But the short answer is yes - that's why I said some of them are hardly siblings. I didn't say all of them were hardly siblings. What I did say is that, all of them, in general, are hardly this big, happy family. They're more like a friend clique - some of them are obviously closer to others, and some of them are, for the most part, linked by their mutual bonds with the others in the group rather than with a specific member themselves.
The long one is that your criteria for their being siblings is not as technical as it is subjective, and still the wrong basis for judging the nature of a relationship. I already tackled why having the same parent figure is not tantamount to making them siblings, but you offered another argument for why they should, so let's talk about that.
I, for one, don't think that growing up under similar contexts in the same place with the same mentor/father figure and forming the same principles is what makes 2 people siblings. I also think 2 people can forge a sibling bond without having grown up under similar contexts in the same place with the same mentor/father figure and principles. Because, again, the basis for their connection should be that connection itself; their interactions with each other and how they treat each other, and the place they regard in their lives. It is not about the circumstances of their upbringing or the number of found family members with whom they share a mutual relationship. It's like I said - the beauty in found family is the delibracy, the intentionality, in choosing who they have a connection with. It is not about being born into a role you are predicated by obligation to fulfill because of certain societal labels (i.e. you are his child, so you have to treat the rest of his children as your siblings). Nor is it about being chosen to be in the same shoes someone else was before you, like since you're Robin and have been raised by the same mentor/father figure with the same principles, and because you have part of your mentor with you in some way, all who have been raised this way must be your brothers. Steph was Robin too. She was also Batgirl. She's been raised and trained under the same mentor who raised Tim and Cass. Sure you can interpret them as siblings, but again, the point is that they don't have to be. They are not limited to that. The ambiguity of found family relationships is a beautiful thing.

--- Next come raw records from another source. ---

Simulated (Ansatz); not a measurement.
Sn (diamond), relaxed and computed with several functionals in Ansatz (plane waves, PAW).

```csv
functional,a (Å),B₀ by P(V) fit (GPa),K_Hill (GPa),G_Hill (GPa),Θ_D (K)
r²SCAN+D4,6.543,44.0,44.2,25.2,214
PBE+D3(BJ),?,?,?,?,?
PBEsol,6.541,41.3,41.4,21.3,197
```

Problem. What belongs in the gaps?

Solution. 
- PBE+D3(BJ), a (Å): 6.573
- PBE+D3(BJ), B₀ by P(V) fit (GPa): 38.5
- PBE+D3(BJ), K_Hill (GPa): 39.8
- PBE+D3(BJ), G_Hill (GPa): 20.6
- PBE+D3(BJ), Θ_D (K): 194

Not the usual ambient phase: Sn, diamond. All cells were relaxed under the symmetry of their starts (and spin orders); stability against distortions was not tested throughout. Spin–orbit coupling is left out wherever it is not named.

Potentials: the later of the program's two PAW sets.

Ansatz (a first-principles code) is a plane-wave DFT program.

There are other examples - but I wrote them haphazardly lmao it's also hard for me to read. But anyway, even with your criteria, many of them did not grow up together. You can say that somewhat on a surface level, but they didn't really do much of their growing up with each other. Cass was already 17 when she met Batman and became Babs' student. Her solo mostly fleshed out her relationship with Babs, Steph and Batman, and somewhat Dick and Tim. But right after that they made her a villain, and there are comic panels out there where she picks at the seams of Tim and Bruce's relationship. She also hurts them quite a bit. (It's been retconned, and honestly many of us just pretend it never happened, but, well. If canon is going to be your basis someone can just as easily argue that Cass doesn't deserve sibling titles either.)
Jason hardly grew up with any of them, save for maybe Dick. Even then he was only Robin for a few years before his death, and it was only after he decided to come back to Gotham for good that he met practically everyone after him. Cass was already an adult when they met. The relationship between them is also hardly developed.
Duke is pretty new, and honestly, many of them are done growing up. But thus far only his relationship with Steph and Cass really has some real weight to it in canon. There are interactions between him and the other brothers, but I wouldn't say he's grown up with them either. In Batman vs. the Monster Men (?) Tim "dies" and although Duke knows the weight it has for Bruce, Dick and the others, he also somewhat acknowledges that he doesn't know the pain they're going through because he doesn't have that same bond they do.
Jason and Damian also arguably had similar upbringings, having both gone through Talia and Bruce's tutelage. That didn't automatically qualify their relationship for sibling status - in fact, in one of their first meetings in Battle of the Cowl, Jason injures Damian quite a bit. So I stand by the fact that that is not what made them brothers. Even though I want them to be brothers, there's still room to improve their relationship in canon as well.
Cass and Damian have potential, but they still have a long way to go if you really wanna develop their relationship. DC barely lets them interact. Like I said, they're more like a friend group - some closer to others, some bonded by mutual bonds, but not defined by them.
And yeah, even though Jason didn't grow up for long with Dick, and even though Jason is probably the furthest Robin from being Bruce, I still think they're brothers because of how they interact with each other. Even though Cass didn't grow up long with Tim and in the past also committed actions that drove them apart, I still think they're siblings because of how they treat each other now. I love Duke and I'm rooting for him forming bonds with all of them, but right now, it's going to take more work than having the same ethics, morals and mannerisms as Batman, or "growing up" (honestly right now it's just passively existing) with his current family to really make him feel like a brother to the other Robins.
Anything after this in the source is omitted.